Taxpayers could spend up to £11.8million housing migrants at a four-star hotel if they were to stay there for a year, an analysis has revealed. The Home Office has reserved more than 400 of the beds at the Britannia International Hotel in London’s Canary Wharf, agreeing a deal for £81 per night for each asylum seeker who stays there.
The average length of stay for migrants in hotels is understood to be between six and 12 months. This means that taxpayers could pay up to £11.8million if they were to stay for one year. The Home Office said there were currently no asylum seekers or guests resident in the hotel.
Protesters have gathered outside the accommodation in recent days after false claims spread on social media that migrants were being transferred from the Bell Hotel in Epping.
The Essex venue has been at the centre of protests over the past fortnight after the arrest of an Ethiopian man accused of sexually assaulting a schoolgirl within eight days of arriving in the UK on a small boat.
Tommy Robinson, the far-Right activist, and Lee Nallalingham, chairman of Reform in Newham and Tower Hamlets, the borough that covers Canary Wharf, were among prominent figures who spread false rumours that migrants were being transferred from the Bell Hotel to the Britannia, both of which are closed to normal guests.
A police presence of about 15 officers was seen outside the entrance to the London venue on Wednesday morning, including at least four police vans with officers also in nearby streets.

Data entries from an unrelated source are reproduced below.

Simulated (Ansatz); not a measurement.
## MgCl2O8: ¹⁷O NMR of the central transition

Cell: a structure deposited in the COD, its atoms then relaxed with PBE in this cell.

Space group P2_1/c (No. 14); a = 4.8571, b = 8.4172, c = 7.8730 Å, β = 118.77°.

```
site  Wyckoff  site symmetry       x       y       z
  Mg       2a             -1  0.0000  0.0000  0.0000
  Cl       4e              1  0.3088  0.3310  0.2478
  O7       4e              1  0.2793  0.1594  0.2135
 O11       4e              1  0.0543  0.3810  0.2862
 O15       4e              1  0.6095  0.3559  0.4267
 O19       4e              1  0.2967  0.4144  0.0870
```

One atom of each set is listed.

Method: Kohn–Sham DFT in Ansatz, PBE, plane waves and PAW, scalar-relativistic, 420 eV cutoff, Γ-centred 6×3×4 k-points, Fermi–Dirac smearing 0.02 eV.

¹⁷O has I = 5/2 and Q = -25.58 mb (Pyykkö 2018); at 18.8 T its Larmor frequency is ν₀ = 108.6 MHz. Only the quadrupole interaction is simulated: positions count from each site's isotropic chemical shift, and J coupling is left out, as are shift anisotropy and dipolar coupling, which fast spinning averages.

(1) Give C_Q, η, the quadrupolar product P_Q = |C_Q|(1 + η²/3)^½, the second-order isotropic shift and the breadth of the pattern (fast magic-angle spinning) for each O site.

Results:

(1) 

But in a statement, a spokesman for the Home Office said: “Asylum seekers are not being removed from The Bell Hotel in Epping.”
The £81 fee is below the average nightly cost for migrant hotel rooms across the UK, which stood at £118.87 in March, down from a peak of £162.16 in March 2023.
The price of housing migrants in hotels is £5.77million a day. The Home Office has had a policy of reserving empty hotel beds since 2022 in order to give the department a buffer in the event of a surge in crossings.